Tuesday, November 10, 2009

Courage

I think that the virtue that I need to work on the most is courage. Courage has always meant a lot to me, and has always been a large part of my life. I have faced a lot of hard situations during my short life and so having courage has been almost like second nature to me. Over the past year I seem to have lost the courage that I had as a young child. I lost courage in the fact that things would turn out okay. I lost the courage to stay strong through the hard things I encountered. Even though I am often able to appear strong and courageous on the outside, I seem to have lost all that on the inside.

One of the reasons that finding courage is so important to me is because I am beginning to face a lot of things that I do not believe I will be able to get through based on basic human strength alone. See a really good friend of my dad’s (who is practically like a big brother to me) Ashley is leaving in February for Afghanistan. He’s in the United States Marine Corps Reserve, so we’ve all known for a long time that this was always a possibility. He was recalled twice before, but never made it any farther than Camp Pendleton, California. It has been hard on everyone in both my family, the family of people at the company that both he and my dad work for, and his family. He has two young daughters and I can’t even begin to imagine how this will affect them. We have all been trying to squeeze in as much time with him as possible before he leaves for Quantico on Saturday, but it does not feel like enough. I have always been the strong one in my family, but this is becoming one of those situations where I do not think I can be as strong as everyone expects. I want to find the courage in order to stay strong, both for myself and my family, throughout what is sure to be a life changing experience.
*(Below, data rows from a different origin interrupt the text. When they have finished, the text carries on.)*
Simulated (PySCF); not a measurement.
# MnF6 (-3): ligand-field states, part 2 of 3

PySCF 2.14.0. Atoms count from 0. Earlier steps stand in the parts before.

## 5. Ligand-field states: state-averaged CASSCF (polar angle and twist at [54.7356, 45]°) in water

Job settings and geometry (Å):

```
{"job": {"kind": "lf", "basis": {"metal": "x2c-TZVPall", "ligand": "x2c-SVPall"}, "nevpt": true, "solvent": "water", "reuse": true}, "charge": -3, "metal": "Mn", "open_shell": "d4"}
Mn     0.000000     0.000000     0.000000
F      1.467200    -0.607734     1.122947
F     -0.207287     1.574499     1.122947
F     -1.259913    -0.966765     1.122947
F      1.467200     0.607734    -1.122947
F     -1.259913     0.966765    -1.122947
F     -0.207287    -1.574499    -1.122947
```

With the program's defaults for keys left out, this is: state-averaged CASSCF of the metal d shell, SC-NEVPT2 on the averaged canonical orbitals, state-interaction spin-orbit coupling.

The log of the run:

Another reason why I feel that courage is important is because I currently lack the courage to believe that everything is going to be okay. I used to be such a optimist when it came to just about anything, and I was never one to worry about what the future would hold. Even upon graduating from college, when most people are worried sick about where to go from there, I knew where I was headed. I knew that I would be at J. Sarg and I knew that for the next two years of my life I wouldn’t have any worries about what to do. However, now that those two years are slowly drawing to a close I am completely lost as to what to do with myself and my life. I have ideas of where I’d like to be, and who I’d like to have next me, however, I am having a hard time accepting that things will work out for the best.

So that is why I think that finding courage is the most important thing for me to do. I need it in order to stay strong while Ashley is gone; and I need to have the courage to believe that everything will be okay.